Workplace Top Temperatures

This summer has been one of the hottest, with some new records being set across the UK. The TUC is calling for a legal duty on employers to protect workers from heat-related risk after the Met Office issued its first-ever extreme heat warning in July 2021.

Mika Minio-Paluello (who is the Policy Officer for Climate and Industry at the TUC), said in the Guardian that the UK should introduce

  • an absolute indoor maximum temperature of 30°C, with
  • a requirement for employers to introduce cooling measures when temperatures hit 24°C.

It was also observed that Germany, Spain and China had already introduced health and safety rules that set maximum temperatures and the UK should follow suit.

The TUC’s call to action comes as many low-paid workers are being put at increasing risk as temperatures soar during the summer. The TUC warns that during these periods of extreme heat many workers are harvesting fruit, packing deliveries in warehouses and distribution centres and delivering food and documents on bikes and mopeds. In many cases, they do not have regular breaks or access to drinking water.
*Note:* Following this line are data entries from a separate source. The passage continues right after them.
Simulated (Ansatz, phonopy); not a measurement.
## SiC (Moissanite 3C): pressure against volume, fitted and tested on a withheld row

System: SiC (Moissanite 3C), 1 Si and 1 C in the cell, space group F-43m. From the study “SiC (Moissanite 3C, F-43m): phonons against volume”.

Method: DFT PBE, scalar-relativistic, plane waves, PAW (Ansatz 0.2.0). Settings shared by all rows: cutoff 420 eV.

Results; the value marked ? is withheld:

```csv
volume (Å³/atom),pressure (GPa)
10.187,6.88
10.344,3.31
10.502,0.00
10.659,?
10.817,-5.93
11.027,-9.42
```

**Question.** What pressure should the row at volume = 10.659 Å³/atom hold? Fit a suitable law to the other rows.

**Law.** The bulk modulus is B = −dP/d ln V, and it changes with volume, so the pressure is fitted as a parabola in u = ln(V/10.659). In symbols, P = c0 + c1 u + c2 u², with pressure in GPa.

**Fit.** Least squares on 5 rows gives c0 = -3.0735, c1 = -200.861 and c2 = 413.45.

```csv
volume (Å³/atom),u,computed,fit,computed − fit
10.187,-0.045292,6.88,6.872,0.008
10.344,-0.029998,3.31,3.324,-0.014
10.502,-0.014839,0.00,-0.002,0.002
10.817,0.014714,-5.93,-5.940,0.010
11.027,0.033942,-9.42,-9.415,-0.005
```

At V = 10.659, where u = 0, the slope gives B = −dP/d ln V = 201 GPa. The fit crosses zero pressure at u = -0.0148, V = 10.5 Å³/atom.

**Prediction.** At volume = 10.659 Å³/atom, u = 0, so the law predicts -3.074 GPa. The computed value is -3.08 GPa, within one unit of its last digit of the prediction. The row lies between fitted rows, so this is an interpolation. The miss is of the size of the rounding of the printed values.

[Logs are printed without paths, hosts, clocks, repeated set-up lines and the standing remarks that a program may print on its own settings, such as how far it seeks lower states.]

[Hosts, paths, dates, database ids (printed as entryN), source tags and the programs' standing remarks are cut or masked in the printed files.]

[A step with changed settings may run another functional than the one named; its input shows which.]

Extreme heat can cause dehydration and exhaustion and can also increase the likelihood of industrial accidents because concentration levels are affected when temperatures significantly rise.

At present, there is no legal requirement for employers to set minimum or maximum working temperatures. The Workplace (Health, Safety and Welfare) Regulations 1992 outline particular requirements for most aspects of the working environment. Although it does recommend a minimum temperature of 16°C (13°C if employees are carrying out physical work), it does not specify a maximum temperature limit.